Sunday, May 28, 2006

Why 63,400,000 is no big deal

Over this weekend I've heard from friends not once, not twice, but three times that the American Idol finale got 63.4 million votes (LA Times article). This is usually followed up with the "more than any votes for President" and of course, the implication that our society is going to hell.

I'm a numbers guy so I'm automatically skeptical of any number thrown at me (since I've been known to throw a few "well-contexted but not always complete picture" numbers myself). I'm not going to go into the reasons why it's silly to try to measure the American Idol votes against the Presidential election. I'm just going to give the AI votes the benefit of the doubt and pretend they were just as legitimate a gesture of voting as a Presidential vote.
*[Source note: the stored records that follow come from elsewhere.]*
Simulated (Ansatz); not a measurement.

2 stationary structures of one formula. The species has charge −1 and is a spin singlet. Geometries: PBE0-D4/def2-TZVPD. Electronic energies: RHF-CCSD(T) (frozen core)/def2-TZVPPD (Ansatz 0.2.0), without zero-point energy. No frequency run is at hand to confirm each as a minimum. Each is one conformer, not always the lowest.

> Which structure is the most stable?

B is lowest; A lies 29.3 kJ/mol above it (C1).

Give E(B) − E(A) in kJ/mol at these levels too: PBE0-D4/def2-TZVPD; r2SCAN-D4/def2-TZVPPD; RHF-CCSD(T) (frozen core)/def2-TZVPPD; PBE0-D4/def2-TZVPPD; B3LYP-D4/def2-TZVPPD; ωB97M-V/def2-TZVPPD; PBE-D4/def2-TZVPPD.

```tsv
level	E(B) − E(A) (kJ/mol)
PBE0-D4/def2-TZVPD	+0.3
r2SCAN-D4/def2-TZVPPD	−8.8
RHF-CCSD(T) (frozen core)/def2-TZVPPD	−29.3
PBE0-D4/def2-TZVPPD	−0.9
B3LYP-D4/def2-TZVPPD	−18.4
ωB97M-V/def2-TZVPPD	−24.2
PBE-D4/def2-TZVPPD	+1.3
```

In this Wikipedia entry, we see that in the last Presidential election, Dubya received 62 million votes, 1.4 million short of the American Idol number. So it's true, there were more votes for two American Idol contestants than for the winner of the US President race. But let's even things out...

Kerry received 59 million votes and the other candidates got a handful as well. The total votes cast in the 2004 election was 122.3 million... effectively kicking American Idol's butt. Sleep well my friend, our society is safe, for the time-being.

Why do I bother bringing this up? I am always fascinated by our fascination with statistics. In my experience as an analyst, I was constantly asked for numbers. Unfortunately, what I realized shortly into my career was that I wasn't being asked for the real numbers, I was being asked for sound bites (preferably, positive ones). Real numbers are complex and are usually only relevant in the very specific context that generated those numbers. Translation: Not very useful for marketing and management.

In business, real numbers are cherry-picked for sound bites. Kids, never trust numbers.